“The overwhelming majority of [IAAF} Council members from all parts of the globe decided that the opportunity to take the world track and field championships into a market where we have never been before,” he said.
“And given the opportunities that we have for many, many years been trying to promote in the States, we had to do that. It is the world’s largest global sports market.
“It was an opportunity that was presented to the Council for all sorts of reasons, that was probably not going to come around again for some time.
"There were political and financial considerations – and when I talk about that let me be clear it was about the way the funding package came together, it was about the difficulty in the US in getting Governors and Mayors of cities to sign guarantees – it just doesn’t happen.
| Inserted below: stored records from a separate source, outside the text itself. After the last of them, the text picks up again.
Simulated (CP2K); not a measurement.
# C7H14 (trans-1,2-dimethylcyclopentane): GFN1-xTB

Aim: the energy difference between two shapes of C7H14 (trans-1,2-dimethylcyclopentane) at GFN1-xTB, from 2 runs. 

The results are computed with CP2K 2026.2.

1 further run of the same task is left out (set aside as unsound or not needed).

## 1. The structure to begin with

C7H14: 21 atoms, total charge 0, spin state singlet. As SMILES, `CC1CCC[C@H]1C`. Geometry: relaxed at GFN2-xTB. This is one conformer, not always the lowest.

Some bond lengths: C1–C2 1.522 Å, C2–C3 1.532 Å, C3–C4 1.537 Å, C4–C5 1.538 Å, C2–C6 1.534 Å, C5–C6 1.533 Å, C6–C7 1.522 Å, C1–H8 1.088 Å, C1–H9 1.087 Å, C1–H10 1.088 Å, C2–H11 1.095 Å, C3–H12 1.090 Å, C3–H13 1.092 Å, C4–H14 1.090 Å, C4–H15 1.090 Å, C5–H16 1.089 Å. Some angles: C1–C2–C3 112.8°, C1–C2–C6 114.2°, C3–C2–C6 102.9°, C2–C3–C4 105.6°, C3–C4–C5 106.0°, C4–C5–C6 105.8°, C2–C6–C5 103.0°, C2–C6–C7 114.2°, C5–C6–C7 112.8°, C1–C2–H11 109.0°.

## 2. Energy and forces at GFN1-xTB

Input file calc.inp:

“A unique funding package came together in the town that is known as Tracktown USA and, yes, we in a way circumvented process, and I think we would be the first to admit that, but I do think good Presidency, which is what Lamine Diack showed that day, and good Council support, which is what we showed that day, recognised that this was a unique opportunity, it did have to be grabbed and it probably wasn’t coming around again.
“And that certainly does not stop in two years’ time a European city throwing its hat into the ring. I’m sure the council would look very favourably at a good European bid. But this was an opportunity that I think was the right opportunity to grab.”
Coe also spoke passionately about one of his main aims if he is able to defeat rival Sergey Bubka for the right to succeed President Diack at the next IAAF Congress in Beijing – the establishment of an external, fully Independent anti-doping agency to deal with doping violations in international athletics.
The policy has been formed amid allegations that Russia has been organising a systematised doping system which has gone unchecked by the international governing body, and amid widespread unease about individual athletes including US sprinters Justin Gatlin and Tyson Gay returning to the sport after, respectively, serving two doping bans and having a two year ban halved for assisting anti-doping authorities.
“The time is right ,” said Coe, who has been here at the first-ever European Games in his role as chairman of the British Olympic Association.
“I feel very strongly about this.
"Those of you who have known me for many years will know that in 1981 I was the first athlete to speak at an IOC [International Olympic Committee] Congress. I was given four minute to speak on behalf of the athletes, and I spent 2min 45sec talking about the dangers of doping.
“That is not the full story of our sport, nor should we ever let it be, but an independent anti-doping agency I think is required.
"It will take pressure off Member Federations in terms of resources and litigation."
“I want to double the pool - so at the moment we test the top 10 athletes in 47 disciplines and I would like with the agreement of the [IAAF} Council to move that to 20.
“If we double the pool we’ll probably be dealing with more cases each year and I’m prepared to reallocate resources in order to do that.
"I think it is so important now to be seen to be at the forefront and actually to be the template for International Federations.
“This will also speed up the anti-doping process.
"The distance between positive A and B and the actual sanction is often too long.”
On the subject of Gatlin racing, he responded: “I am always uncomfortable with athletes that have failed tests being back in the sport.
"But I also recognise that lifetime bans are not a realistic proposition as there are too many legal restraints against it.”